Back to articles list Articles Cookbook
13 minutes read

Charting with SQL: A Guide For Beginners

SQL, often known as Structured Query Language, is a valuable tool for data analysts. It enables you to query, update, and organize your data. This is a critical precondition for making charts. In this article, we’ll explore how to prepare data with SQL for use in data visualizations.

Raw data is only valuable if you know how to clean and organize it. Thus, properly preparing data for charts is an important step in making captivating and informative graphs. In this article, we’ll discuss how to use SQL to clean data that you’ll use in a chart.

Charts are visual representations of data that include bar graphs, line graphs, pie charts, box plots, and many others. Their goal is to convert complex data into clear, actionable insights. This is especially important because data analysts must be able to communicate their insights to the rest of their team and to other stakeholders.

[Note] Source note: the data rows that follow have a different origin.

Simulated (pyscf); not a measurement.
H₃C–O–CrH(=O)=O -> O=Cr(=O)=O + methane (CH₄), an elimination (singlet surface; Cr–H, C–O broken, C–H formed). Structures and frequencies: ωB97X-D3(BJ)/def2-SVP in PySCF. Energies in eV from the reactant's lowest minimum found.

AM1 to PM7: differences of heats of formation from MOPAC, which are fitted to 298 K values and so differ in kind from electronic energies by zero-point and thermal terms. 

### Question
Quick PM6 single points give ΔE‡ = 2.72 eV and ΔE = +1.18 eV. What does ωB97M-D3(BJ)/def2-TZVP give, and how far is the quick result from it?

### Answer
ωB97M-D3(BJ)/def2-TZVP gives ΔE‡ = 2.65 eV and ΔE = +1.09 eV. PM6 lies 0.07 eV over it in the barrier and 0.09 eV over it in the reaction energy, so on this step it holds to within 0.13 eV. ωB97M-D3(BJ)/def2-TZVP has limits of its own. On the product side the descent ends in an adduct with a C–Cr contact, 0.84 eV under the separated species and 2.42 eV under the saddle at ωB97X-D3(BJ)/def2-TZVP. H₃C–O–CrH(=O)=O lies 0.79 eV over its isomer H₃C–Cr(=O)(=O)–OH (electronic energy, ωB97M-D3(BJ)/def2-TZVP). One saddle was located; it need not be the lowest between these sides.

While SQL excels in data cleaning and preparation, it lacks a built-in charting functionality. However there are plenty of external resources for doing this, including Tableau, Looker Studio, Power BI, or Python libraries. That being said, the quality of your graphs is only as good as the data used to create the graphs themselves. If the data is not properly prepared, your graphs will not be able to express any meaningful message.

As a result, SQL remains extremely important. And what better time to begin studying than now, with our SQL for Data Analysis course? This course will teach you all the key skills for preparing data for graphs.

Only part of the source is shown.